FRANK ZAPPA — We're Only in It for the Money (The Mothers Of Invention) (review)

FRANK ZAPPA — We're Only in It for the Money (The Mothers Of Invention) album cover Album · 1968 · Jazz Related Rock Buy this album from MMA partners
5/5 ·
Warthur
The ultimate musical "a curse on all your houses", before Altamont, before the National Guard shooting students in Ohio, before the chaos at the 1968 Democratic convention and the victory of Richard Nixon, Zappa and the Mothers were there, right in the thick of the summer of love, exposing it for the sham that it is whilst refusing to let the establishment off the hook at the same time. Lyrically bang on target, the album expresses Zappa's anger as the momentum of the civil rights movement and all the movements for progressive social change that had built up in the earlier part of the decade is squandered by naive hippies espousing incoherent, vacuous philosophies and showing more interest in taking drugs and getting laid than genuinely changing the world. Along with Love's "Forever Changes" and *maybe* the work of the Doors, this ranks amongst the very first albums to suggest that the Age of Aquarius might, in fact, simply be a washout.
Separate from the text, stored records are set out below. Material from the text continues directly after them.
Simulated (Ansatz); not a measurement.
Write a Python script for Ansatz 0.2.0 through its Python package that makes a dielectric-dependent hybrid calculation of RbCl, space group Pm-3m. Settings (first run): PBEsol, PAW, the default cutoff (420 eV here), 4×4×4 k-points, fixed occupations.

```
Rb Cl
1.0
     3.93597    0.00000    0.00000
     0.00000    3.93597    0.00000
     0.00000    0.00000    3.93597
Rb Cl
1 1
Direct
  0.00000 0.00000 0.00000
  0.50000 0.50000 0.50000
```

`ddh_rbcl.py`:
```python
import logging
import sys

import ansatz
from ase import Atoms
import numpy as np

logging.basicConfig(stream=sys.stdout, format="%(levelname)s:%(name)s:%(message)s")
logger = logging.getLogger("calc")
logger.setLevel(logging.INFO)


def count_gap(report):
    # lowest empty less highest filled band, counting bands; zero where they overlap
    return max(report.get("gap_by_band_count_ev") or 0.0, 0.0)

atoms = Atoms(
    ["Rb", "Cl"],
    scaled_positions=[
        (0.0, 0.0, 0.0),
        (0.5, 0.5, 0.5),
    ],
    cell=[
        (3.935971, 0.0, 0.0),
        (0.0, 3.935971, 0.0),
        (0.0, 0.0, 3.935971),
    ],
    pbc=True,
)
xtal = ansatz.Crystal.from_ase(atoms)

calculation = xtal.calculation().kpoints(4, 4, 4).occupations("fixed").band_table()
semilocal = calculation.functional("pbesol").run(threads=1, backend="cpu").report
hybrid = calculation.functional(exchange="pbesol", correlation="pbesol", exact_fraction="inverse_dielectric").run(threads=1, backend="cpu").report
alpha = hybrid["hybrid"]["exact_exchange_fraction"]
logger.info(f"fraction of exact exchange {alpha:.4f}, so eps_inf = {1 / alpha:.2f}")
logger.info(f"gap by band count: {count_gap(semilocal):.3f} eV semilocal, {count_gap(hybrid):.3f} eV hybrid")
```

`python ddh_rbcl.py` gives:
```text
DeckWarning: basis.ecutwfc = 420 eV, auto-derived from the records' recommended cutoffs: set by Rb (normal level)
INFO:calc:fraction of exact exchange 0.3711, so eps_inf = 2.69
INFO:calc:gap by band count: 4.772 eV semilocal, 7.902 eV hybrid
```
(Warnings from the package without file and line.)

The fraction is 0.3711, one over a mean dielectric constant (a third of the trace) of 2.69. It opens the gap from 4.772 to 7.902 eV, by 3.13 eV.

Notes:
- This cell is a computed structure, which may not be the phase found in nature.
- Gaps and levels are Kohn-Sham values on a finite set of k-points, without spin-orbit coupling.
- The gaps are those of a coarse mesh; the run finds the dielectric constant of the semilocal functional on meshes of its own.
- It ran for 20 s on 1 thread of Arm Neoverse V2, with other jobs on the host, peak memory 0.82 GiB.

Musically speaking, it's a bit less schizophrenic than Absolutely Free, partially because of the unity of the concept. Between the tape effects and whisperings at the edge of the recording, some of which hide the inner thoughts of the hippy musicians the band are parodying, the music begins with a strident, almost militant tone with "who needs the peace corps", takes pot-shots at the establishment with "Bow-Tie Daddy" and "Mom and Dad", and as the 60s generation gets gradually consumed by Vietnam amidst the fairytale gadding about of "Let's Make the Water Turn Black" the music - like the movement it is criticising - breaks down and gives way to the incoherence musique concrete of The Chrome Plated Megaphone of Destiny. This and "Absolutely Free" are the two major statements of the early Mothers of Invention; Zappa's later music would be more progressive, but the satire would never be quite as finely targeted.